JOAN E. ALESSI
Descansos: The Sacred Landscapes of New Mexico El Sacro Paisaje de Nuevo Mexico

While just one glance at these vibrant images will compel most casual book browsers to engage this work in greater depth, the accompanying essay provides an informative, well-written narrative that explains the origin and folkloric tradition of roadside memorials. These religious markers, we learn from Dr. Sylvia Grider’s incisive essay, are not in themselves unique to the southwestern United States. Rather, they are a universal phenomenon with a long and curious history. The term descanso (literally translated as “resting place”) however, may have indeed originated among the Spanish-speaking vecinos of New Mexico.

Art Gumez, National Park Service, Supervisory Historian
Coauthor: New Mexico: Images of a Land and Its People

“My interest in photographing descansos is rooted in their cultural and religious significance. However, I found an increasing curiosity in the descanso as an artform. The expression of the art takes its form in a diverse display of carvings, paintings, sculpture, iron-work, floral design, and full mixed media displays. This provided intricate and rich subjects from which to choose. The descansos contained in this book are a reflection of both the emotion and dedication of the devotees, as they mourn the passing and celebrate the life of the beloved.”

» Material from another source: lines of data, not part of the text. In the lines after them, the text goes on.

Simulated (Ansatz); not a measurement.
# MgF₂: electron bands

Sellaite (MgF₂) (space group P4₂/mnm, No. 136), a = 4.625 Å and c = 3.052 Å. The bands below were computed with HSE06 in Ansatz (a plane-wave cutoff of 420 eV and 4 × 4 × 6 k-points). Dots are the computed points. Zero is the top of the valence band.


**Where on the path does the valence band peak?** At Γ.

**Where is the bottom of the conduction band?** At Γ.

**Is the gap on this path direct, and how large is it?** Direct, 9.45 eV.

Joan Alessi was born in New York City in 1954. As a naturalist, she has traveled worldwide photographing landscapes, architecture, and many other topics. In the mid 1980’s she was a staff photographer at Longwood Gardens, and has won acclaim at the annual Chadds Ford Art Show, and the Chester County Art Association in Pennsylvania. She relocated to Santa Fe, New Mexico in 1997, and has done photographic projects for the Georgia O’Keeffe Museum, the Museum of Indian Arts and Crafts, and the Wheelwright Museum of the American Indian.

Dr. Sylvia Ann Grider recently retired after nearly 30 years at Texas A&M University. A folklorist and cultural historian, she taught courses in cultural anthropology, Texas cultural history, material culture, and professional ethics. After the fatal collapse of the student-built Aggie Bonfire in 1999, she became Director of the Bonfire Memorabilia Project, an initiative to collect, preserve, and archive the artifacts from the spontaneous shrine which developed at the bonfire site in memory of the twelve students who were killed in the collapse. That work led to her current research into the phenomenon of roadside crosses, or descansos, as they are known in New Mexico.